GM And Toyota. A Tale Of Two Losers

Bertel Schmitt
by Bertel Schmitt
gm and toyota a tale of two losers

General Motors hasn’t made money on its core auto business since 2004 – and did nothing. Same cars, same talk, same mismanagement. GM is in the government’s intensive care, hangs on a the tax payer’s money drip, and still hasn’t changed.

Contrast that to Toyota. Toyota will announce its first operating loss in its history – approx $1.6b, less than GM’s monthly cash burn – and Toyota went to battle stations months before the announcement.

Toyota does everything GM failed to do. They changed the management. Akio Toyoda, grandson of the founder, will take over as president. Even before he’s officially taking the job, Toyota “appears ready to overhaul its entire operations, from development to production to its sales network,” the Nikkei (sub) reports. Nothing is sacred. Plants are idled worldwide. Output is slashed. A few days ago, the company held a meeting in Nagoya that was attended by 1,000 representatives from Toyota dealerships across the country. Toyoda made it clear that he would not hesitate to drastically revise the firm’s domestic sales structure. And that’s just the beginning. More drastic moves are afoot.

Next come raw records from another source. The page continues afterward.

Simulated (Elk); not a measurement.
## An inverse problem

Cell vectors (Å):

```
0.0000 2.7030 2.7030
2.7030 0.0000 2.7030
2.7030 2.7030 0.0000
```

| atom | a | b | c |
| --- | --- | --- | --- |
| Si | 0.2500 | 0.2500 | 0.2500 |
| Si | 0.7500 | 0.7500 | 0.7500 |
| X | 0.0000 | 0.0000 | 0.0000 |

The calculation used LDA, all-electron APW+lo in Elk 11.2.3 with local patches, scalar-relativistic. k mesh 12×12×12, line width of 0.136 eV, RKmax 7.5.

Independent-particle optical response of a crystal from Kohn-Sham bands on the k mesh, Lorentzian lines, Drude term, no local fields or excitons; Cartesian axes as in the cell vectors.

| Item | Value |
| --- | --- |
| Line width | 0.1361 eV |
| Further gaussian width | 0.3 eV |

Toyoda has created a team of employees charged with devising new corporate visions, including making decisions on future domestic and overseas lineups, production system and sales networks.

While GM is painting rosy pictures about pent-up demand and sales which will soon rebound, Toyota is preparing for the worst.

Total global output capacity for all carmakers is 100m units a year. Actual demand is estimated at about 60 million cars worldwide. According to industry figures, capacity utilization below 80 percent spells trouble. With capacity utilization of 60 percent (and falling) the world’s auto industry is in deep trouble. Again, Toyota alone has excess capacity of more than a million units.

While GM was betting on SUVs and available credit, Toyota aims to take the lead in the industry by introducing not only the most environmentally friendly cars but also budget vehicles for emerging countries and (yes) slick models that can spark young people’s interest in cars.

While GM was fleecing its suppliers and even drove its own Delphi into bankruptcy, Toyota is worried about the health of its suppliers. Toyota has conducted an emergency poll of around 50 parts suppliers, to grasp their fundraising situations. The upshot is that their financial health is rapidly worsening. “We will possibly need to help them secure necessary funds,” said Senior Managing Director Atsushi Niimi, who is in charge of procurement.

While GM coddled the UAW, Toyota slashed most temporary workers, and may let unionized workers go also.

Toyota officially replaced General Motors Corp. as the world’s No. 1 automaker in 2008. At Toyota, this is already regarded as an embarrassing non-event. Everybody knows that the reason is GM’s poor performance, rather than Toyota’s strong results. There were no celebrations at Toyota. Actually, it is an irritation. As the Nikkei says: “Staff are simply left without a new goal to shoot for and a bit weary from frequent changes in production schedules. To raise the morale of its people and suppliers, Toyota needs a new goal other than just “growing bigger” or “becoming No. 1.”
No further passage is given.